And it had everything to do with my kababayans–this warm, fuzzy feeling. I write this now, about a month after landing in that airport and I am afraid the warm, fuzzy feeling is leaving me and I need to remember my thoughts and write it down before memory fails.
I love these about being Pinoy.
I love how heavily invested we are in relationships. I love how family is gold to us. How, it is still unthinkable for us to put care of our loved ones in the hands of strangers. How we still think of caring for our aging parents as not just a solemn duty, not just the right thing to do but as a privilege, a gift, a loving gift wrapped in hugs and kisses and hand holding and trips to Starbucks or Milky Way or Aristocrat or the doctor and whispered ‘Remember when?’s. Love how we still think that caring for them is our final loving gift not just to ourselves but most of all to them–these imperfect human beings who birthed us and raised us as best they could.

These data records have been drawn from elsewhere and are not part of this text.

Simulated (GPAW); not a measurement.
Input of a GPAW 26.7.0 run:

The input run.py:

I love that we lovingly step up in the circle of life and close gently and with much love the lives of those who took care of us when we were helpless and babies and care for them now that they are helpless and babies. Full circle, see?
I love how our children know who’s boss. Love that they talk to us in the right tone. Love that they know they are loved mightily and will always come first to us and that mountains will get climbed for them, rivers will be forged for them, flames gone through for them yet that they must speak to us at a certain tone–the tone reserved for when you speak to someone who resides in Mt. Olympus. Love that that ‘mano po’ or a kiss when we walk in and the asking of our blessing when they walk out the door is sacred and inviolable. You may do like an American and be cooool and 9gag all you want but your mama and papa are sacred. No two ways about it. Capisce? (and the answer is, ‘Capisce, your mama highness.’)
I love how we have not lost sight of how people matter more than stuff. I love that, for the most part, we are not materialistic assholes who measure our worth and other people’s worth by their net worth.
I love that we don’t stress about our retirement nest, our 401Ks, our investment portfolios. I love how we laugh easily, party at the drop of a hat and chill when our day isn’t meeting our expectations. San Miguel beer with friends lang ang katapat ng araw na pinagtakluban ng langit. We invented the KARAOKE machine. KARAOKE, baby! Enough said. Where is that Nobel Peace Prize??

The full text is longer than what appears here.